Who’s Defending Microsoft Defender? Breaking Down Modern BYOVD Attacks

Recently, the Inversion6 Incident Response team has been tracking an uptick in cyberattacks that hijack vulnerable Windows drivers to crash endpoint detection and response (EDR) systems, most notably Microsoft Defender. 

These are known as Bring Your Own Vulnerable Driver (BYOVD) attacks and they don’t rely on fancy exploits or cutting edge, adversarial AI. Instead, they target files Windows already trusts, repurposing them to crash your endpoint protection tools with relative ease. After that, they can cause all sorts of trouble without being detected. 

We’ve seen this up close in several recent cases. Here’s how it happens, how to spot it and what to do if you’ve already been hit with a BYOVD attack. 

When Trust Turns Against You 

Whenever Windows loads a driver, it first checks whether it’s “digitally signed.” A signed driver is one that originates from a trusted source, hasn’t been modified, and is therefore allowed to interact directly with the operating system kernel - the most privileged level of access. 

As operating systems have evolved, it’s become much harder to sneak a malicious driver into the system. But attackers adapt quickly, exploiting the process by piggybacking malicious code on vulnerable drivers that are already signed. 

Sometimes they target old drivers that are often no longer in use. Sometimes they find a small flaw that was never patched. Either way, Windows will still allow them through the door as long as the drivers are signed (and that code signature hasn’t been revoked). 

Many of the recent attacks we’ve seen have started with a driver called RWDRV.sys from ThrottleStop. This file is legitimate, code-signed and trusted. However, hackers are using it to load a second driver - often HLPDRV.sys - which contains the malicious payload.  
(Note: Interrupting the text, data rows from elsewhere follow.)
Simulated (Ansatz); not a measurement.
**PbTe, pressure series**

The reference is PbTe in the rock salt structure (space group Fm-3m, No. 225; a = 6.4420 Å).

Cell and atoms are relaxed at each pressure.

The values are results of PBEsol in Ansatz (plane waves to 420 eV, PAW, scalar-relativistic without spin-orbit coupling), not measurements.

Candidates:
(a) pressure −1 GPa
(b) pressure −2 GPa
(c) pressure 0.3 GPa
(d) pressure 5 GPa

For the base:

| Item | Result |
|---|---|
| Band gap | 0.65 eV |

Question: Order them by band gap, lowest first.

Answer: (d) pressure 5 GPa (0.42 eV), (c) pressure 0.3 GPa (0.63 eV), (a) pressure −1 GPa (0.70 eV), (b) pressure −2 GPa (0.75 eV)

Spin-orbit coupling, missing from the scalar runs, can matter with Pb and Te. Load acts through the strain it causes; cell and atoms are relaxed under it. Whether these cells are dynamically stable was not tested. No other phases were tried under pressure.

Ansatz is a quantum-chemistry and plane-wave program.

This second driver is what is used to crash or disable various EDR systems, from Microsoft Defender to CrowdStrike to SentinelOne and more. 

How it Works 

For a BYOVD attack to work, an attacker must already have administrative access to your device. Without administrative privileges, they can’t install drivers or load malicious services - so gaining that access is always step one, often through phishing, remote access exploitation or some other malicious software delivery. The vulnerable driver is simply the method they use to remove endpoint protections and solidify their control. This is also the step that clears the path for ransomware or data exfiltration. 

While Akira ransomware has been publicly associated with the recent strikes on EDR, including Microsoft Defender, BYOVD strikes are not tied to one specific threat actor. Once the attacker has kernel-level access and EDR is offline, they can do pretty much whatever they want. 

Detection 

As a general rule, whenever your EDR stops reporting, it’s time to investigate immediately. One of the most dangerous elements of a BYOVD attack is that it takes away your visibility, leaving you blind to the attackers next series of moves.  

In cases we’ve investigated, we’ve seen several recurring indicators. Drivers like RWDRV.sys and HLPDRV.sys show up across multiple incidents and malicious services have often appeared under the name MGDSRV or HLPDRV. Legitimate Microsoft tools like consent.exe might also appear, used to bypass user access control prompts. 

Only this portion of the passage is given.